Remember the people, not the story

by Anna Etra

I wanted my senior column to be epic. I wanted to have the one senior column where people talked about it for years after. I tried. I wrote 600 words comparing my six years at Harvard-Westlake to the corresponding six seasons of “Lost,” but ultimately let Sammy cover that one. I picked up my 10th grade Choices and Challenges letter a few weeks early to get some inspiration from my ambitious sophomore self. I talked about the fact that even though I joined multiple committees and councils senior year, the yearbook didn’t accurately reflect how active I was in the Harvard-Westlake community. I took a stroll down memory lane recounting the significant moments of my young Harvard-Westlake career.

Luckily, I will always have those columns for me. But for this, I have something else in mind, a combination of them.

When I come to think about it, there are surprisingly few things I regret about my Harvard-Westlake experience. I mostly regret not trying enough new things and utilizing the facilities that were available to us.

On the other hand, there is so much I won’t regret. I don’t regret the extra classes I took in 11th grade, I don’t regret my 10 minutes of seventh grade Chorus and I don’t regret my three years on the Chronicle, Opinion section represent!

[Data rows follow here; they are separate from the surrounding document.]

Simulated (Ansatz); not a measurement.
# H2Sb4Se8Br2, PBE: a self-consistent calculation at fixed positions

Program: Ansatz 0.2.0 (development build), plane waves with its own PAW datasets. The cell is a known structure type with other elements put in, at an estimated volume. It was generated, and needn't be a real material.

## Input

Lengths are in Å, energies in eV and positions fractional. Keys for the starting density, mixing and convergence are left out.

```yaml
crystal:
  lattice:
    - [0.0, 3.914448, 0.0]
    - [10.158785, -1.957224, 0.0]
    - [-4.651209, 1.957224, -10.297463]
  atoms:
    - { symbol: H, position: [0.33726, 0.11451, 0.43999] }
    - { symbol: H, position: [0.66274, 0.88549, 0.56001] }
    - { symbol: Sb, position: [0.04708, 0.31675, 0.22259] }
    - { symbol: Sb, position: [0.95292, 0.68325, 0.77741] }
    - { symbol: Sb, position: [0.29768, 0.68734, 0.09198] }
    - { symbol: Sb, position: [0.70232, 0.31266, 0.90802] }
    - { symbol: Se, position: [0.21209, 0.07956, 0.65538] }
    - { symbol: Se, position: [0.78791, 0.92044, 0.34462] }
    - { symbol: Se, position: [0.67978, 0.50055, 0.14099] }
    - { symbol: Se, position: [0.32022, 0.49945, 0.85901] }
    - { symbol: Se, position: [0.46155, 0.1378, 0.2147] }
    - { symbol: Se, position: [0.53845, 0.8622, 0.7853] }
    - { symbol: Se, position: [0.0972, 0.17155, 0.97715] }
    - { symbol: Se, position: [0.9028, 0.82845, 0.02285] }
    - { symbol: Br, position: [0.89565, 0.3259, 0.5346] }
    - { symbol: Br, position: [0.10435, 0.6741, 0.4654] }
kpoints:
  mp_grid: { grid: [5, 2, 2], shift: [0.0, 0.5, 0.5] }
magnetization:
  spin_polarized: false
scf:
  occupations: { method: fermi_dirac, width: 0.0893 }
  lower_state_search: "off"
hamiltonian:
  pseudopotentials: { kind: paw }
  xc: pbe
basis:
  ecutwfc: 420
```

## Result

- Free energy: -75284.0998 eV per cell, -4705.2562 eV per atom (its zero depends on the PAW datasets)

I cannot write my senior column without saying that I wore a lot of neon clothes at the Middle School, and I was inept at opening my locker in eighth grade. Shoutout to the Charmin Ultra jingle and the scratch and sniff versions of Shakespeare. I only went to one semiformal, and enjoyed the various day trips to the beach, Universal Studios, Magic Mountain and Disneyland.

Don’t worry, there are no spoilers ahead. But there is a major lesson I learned from the finale of “Lost.” Not only the fact that staying up extremely late is not beneficial, but although there was so much mystery in the show, the plot line was confusing and convoluted, and relatively few people remained loyal to the show, “Lost,” like Harvard-Westlake, was about the people. The people I met here, and the memories I made at Harvard-Westlake will be unparallel to those formed when I travel to New York on Aug. 22. I won’t be able to replicate being an honorary swim team member. My nightly sleepovers with my roommate will not compare to my high school school night sleepovers. But, on that airplane ride to school, I won’t be wearing my light blue Lacoste shirt, fold-over maroon Hard Tail skirt and black Juicy flip-flops as I did when I boarded flight 1992 to 700 North Faring Road.

In six years, I will have attended five graduations, taken nine AP tests, learned all 280 of my classmates’ names (and the ones who left) had 40 teachers, took 46 classes, played four sports seasons, experimented with eight electives, attended 24 Chronicle layouts, filled out 15 requests for excused absences at the Upper School, missed 216 periods 10th through 12th grade and sat through one fake detention. And then, I graduated.